When new to a skill you may take one single Cue (A) at a time and use that for a few minutes or a few repetitions. Then switch to another (B), and then switch to another (C). You can repeat that cycle as many times as you like. Use rest in between to refresh your attention.

Eventually, you will be able to hold attention on two cues at once (AB, AC, or BC), and over hundreds of successful repetitions the brain and body will adapt and then desire greater complexity. In this way your attention and control over the movements will improve. Then you will be able to hold 3 or more at one time (ABC).

Learning to use and gradually increase the complexity of cues is one of the hallmarks of our training approach. To create a ‘super-learning’ environment for yourself you want to set up just enough challenge on your brain, so that success follow more frequently than failure. You don’t want there to be too little complexity so that your brain grows bored and wanders, nor too much complexity that you lose control, confuse the brain, and fail more often than succeed.

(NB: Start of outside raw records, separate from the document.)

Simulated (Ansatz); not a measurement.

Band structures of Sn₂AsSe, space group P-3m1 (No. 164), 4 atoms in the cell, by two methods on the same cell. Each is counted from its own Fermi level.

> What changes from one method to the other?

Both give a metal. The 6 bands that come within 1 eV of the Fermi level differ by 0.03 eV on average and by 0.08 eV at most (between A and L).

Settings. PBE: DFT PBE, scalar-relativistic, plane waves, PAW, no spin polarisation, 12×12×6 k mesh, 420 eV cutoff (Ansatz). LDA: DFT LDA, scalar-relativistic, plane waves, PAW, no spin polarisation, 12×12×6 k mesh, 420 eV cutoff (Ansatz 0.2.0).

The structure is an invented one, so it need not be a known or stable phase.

You may have many features you are working on but you need to consider how effectively you will dividing your attention between them. So, you need to identify the highest priority (or most fundamental) focal points first.

There are many ways to distribute the concentration so you can work on multiple cues:

For example: cues A, B, and C

You can give attention to one thing for a small period of time…

For 15 minutes, give 5 minutes for each cue…

  • 5 minutes – cue A
  • 5 minutes – cue B
  • 5 minutes – cue C

Or, you can give attention to one thing at a time, but cycle through those cue s frequently and repeat the cyle a few times…

For 15 minutes, do one repeat for each cue in a row, and then keep repeating that cycle for 15 minutes…

  • 1 repeat cue A
  • 1 repeat cue B
  • 1 repeat cue C

The idea is that you are deliberately sending repetitious signals through a motor-control circuit so that your brain is triggered to strengthen that specific circuit. If you bounce around one your focus you lose the quality of stimulation your brain needs to strengthen a specific circuit.

 

Cue Complexity

Rather than reach a certain level of skill and then turn off the brain to swim, in our method of learning we increase the challenge on the brain to increase the resilience of our skills.

The brain has only so much capacity to concentrate on new skills. It takes time to imprint a skill so that it becomes automatic (controlled smoothly by a subconscious part of the brain). Once we feel a certain skill becoming easier, almost automatic, we can increase the challenge gradually to strengthen that skill further.

In the first stage of our training we use just cues extensively – starting with just one cue at a time, and then holding two at a time and then three or more (refer to Blending Cues above).

In the next stage, we add Stroke Counting with Cues. This activates and integrates both sides of the brain in more powerful ways.

In the next stage, we add Tempo with Cues.

And, in the ultimate stage, we practice holding all three at the same time.